It's ok. You can yell if you like. I'll just be sitting in the corner crying. But really. Go ahead.
Now that we have that out of the way, I'm going to ask another risky question. Here goes...
Do you like me?
Whoa whoa. That's a loaded question. It's not really what I meant, so let me try and break it down.
You see, I just added a sweet new feature to this here blog. Do you see that pink bar at the top of the page (it follows you around too when you scroll - but not in the creepy way!)? Well it takes you to my email subscription.
And I was thinkin... well... if you like me and all, maybe you could just click on it, and subscribe to my new posts.
That way I have at least ONE person other than my mom reading my new posts.
I sound like a real catch don't I??
Let's talk donuts shall we??
This was my first yeast-risen donut attempt ever. And it was the same day I made the Hummingbird Donuts.
Talk about donut overload. In the best way possible.
You could say I was exhausted at the end of that day. But it was well worth it. These were the best homemade donuts EVER! I may or may not have eaten two that night. Ok three.
Four! It was FOUR alright?! Now stop staring at me like that!
I made them the good ole old fashioned way. Two rises for the dough, ghetto donut cuttin' tools and all.

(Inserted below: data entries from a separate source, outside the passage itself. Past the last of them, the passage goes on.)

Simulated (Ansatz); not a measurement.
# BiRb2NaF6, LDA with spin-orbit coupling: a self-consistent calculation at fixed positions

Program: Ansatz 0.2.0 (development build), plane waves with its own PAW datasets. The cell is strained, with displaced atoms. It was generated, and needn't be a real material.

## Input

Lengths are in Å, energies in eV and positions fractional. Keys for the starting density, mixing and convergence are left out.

And then fried them in a saucepan with a deep frying thermometer and vegetable oil.
Let me tell you a secret. Glass stoves aren't the best resources for deep frying. The heat isn't consistent enough at all times. Some batches took a long time (read = five minutes - I have patience problems), and other batches burned in two minutes because I couldn't keep the heat down!
Buy a gas burning stove immediately!
Or a deep fryer.
Or just pay closer attention than I did.
Whatever suits your budget.
March issue of Saveur Magazine. It's a special issue on donuts, and that's part of what got me started on this series. There are just so many tasty recipes to try!
The original recipe called for vanilla glaze, and as seriously good as that sounded, since I had literally spent the entire day making, baking, rolling, cutting and frying donuts, I could hardly lift a finger at the end, let alone make a glaze for these.
So I went the classic powder direction.
But really it was just being lazy. It happens to the best of us.
But really who can blame a girl? These take all darn day to make!
But holy cow they are worth it! Put these on you to-make list! Only though when you have a day to dedicate to them.
And the best part is you get little donut holes out of them too! Aren't they so cute! I shall call them squishy and they shall be mine! (I know you know that movie!!)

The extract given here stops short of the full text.